Uber and Lyft Lawsuit Is Like ‘Square Peg and Two Round Holes,’ Says Judge
The two companies are being sued by their drivers for misclassifying drivers as independent contractors and skipping out on paying employee benefits and insurance.
In some ways Uber and Lyft drivers are like independent contractors, according to the court rulings. Independent contractors work under specific terms of a contract or verbal agreement, but are not held to a particular time schedule. The companies’ main argument was that drivers have flexible hours.
There is also the fact that Uber drivers receive instructions to play soft jazz on the radio station NPR in their cars and Lyft drivers are not allowed to smoke in their cars. The wording of such orders are not phrased like the suggestions the companies have claimed they are, said both Chen and Chhabria in their rulings.
The judges found it hard to fit Uber and Lyft drivers into either the definition of an independent contractor or the definition of an employee.
The juries in these cases would be dealing with “a square peg and asked to choose between two round holes,” wrote Chhabria.
What further convinced the judges not to dismiss the cases was that the companies’ arguments fell flat.
Uber argued that it wasn’t a transportation company but in fact a technology company.

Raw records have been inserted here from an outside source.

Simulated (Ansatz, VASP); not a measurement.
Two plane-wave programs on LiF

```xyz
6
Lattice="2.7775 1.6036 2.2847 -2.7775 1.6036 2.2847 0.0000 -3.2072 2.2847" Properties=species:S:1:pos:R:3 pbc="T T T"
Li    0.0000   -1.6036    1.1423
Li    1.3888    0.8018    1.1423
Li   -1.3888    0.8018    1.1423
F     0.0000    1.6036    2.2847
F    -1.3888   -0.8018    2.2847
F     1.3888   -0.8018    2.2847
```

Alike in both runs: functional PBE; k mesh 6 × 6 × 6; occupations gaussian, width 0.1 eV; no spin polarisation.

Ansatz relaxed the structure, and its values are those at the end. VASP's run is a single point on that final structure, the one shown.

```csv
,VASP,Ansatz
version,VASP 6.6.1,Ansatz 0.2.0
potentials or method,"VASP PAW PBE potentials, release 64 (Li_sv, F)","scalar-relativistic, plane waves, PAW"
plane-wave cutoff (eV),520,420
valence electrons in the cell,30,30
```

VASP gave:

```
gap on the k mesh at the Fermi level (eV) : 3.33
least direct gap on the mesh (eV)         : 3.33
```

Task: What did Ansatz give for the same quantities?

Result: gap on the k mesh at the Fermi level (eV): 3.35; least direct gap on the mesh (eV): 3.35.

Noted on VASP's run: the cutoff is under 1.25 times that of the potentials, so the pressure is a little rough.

The lawyer for the drivers in both cases, Shannon Liss-Riordan, called it “a whole new spate of companies who seem to think they can get away with a trick by calling themselves technology companies.”
Chen, the judge in the Uber case, agreed with Liss-Riordan, ruling that going by Uber’s definition, any company that used technology could be considered a tech company.
Uber also argued that the drivers did not provide Uber a service, which is a key part of the legal definition of an employee. Lyft took a similar tone in its defense, painting itself as a “disinterested third party,” in Chhabria’s words.
Both judges found this argument uncompelling.
Chen found that without drivers, Uber could not run as a company, so obviously a service was being provided.
“It strains credulity,” Chen stated in the ruling.
He wrote, “Uber does not simply sell software; it sells rides.”
Other factors that pointed more toward the definition of employee: Uber and Lyft conduct thorough background checks on their drivers; the companies can terminate drivers at any time; and drivers share a percentage of their profits with the companies rather than flat rate fees.
If Uber and Lyft drivers are redefined as employees, they could be eligible for unemployment benefits, workers’ compensation, mileage reimbursement, and car maintenance.
Currently, the cases will only affect those in California. If the drivers were classified as employees, the companies would have to obey California wage laws, which are stricter than in many other states.
Liss-Riordan plans to appeal the courts’ rulings limiting the outcome of the cases to the state of California only—seeking to have the cases apply to drivers nationwide, which could mean more benefits and workers’ rights across the country.
Uber also has a clause in its drivers’ contracts requiring arbitration in lieu of filing lawsuits, which the company could make use of soon, said Liss-Riordan.
In the meantime, Liss-Riordan’s firm is being contacted by drivers across the country in preparation for filing individual arbitration cases in case Uber asserts its arbitration clause.
That’s “the next battle that I’m expecting in the Uber case,” said Liss-Riordan.
Correction: A previous version of this article incorrectly stated future lawsuit plans for Uber drivers across the country. The Epoch Times regrets the error.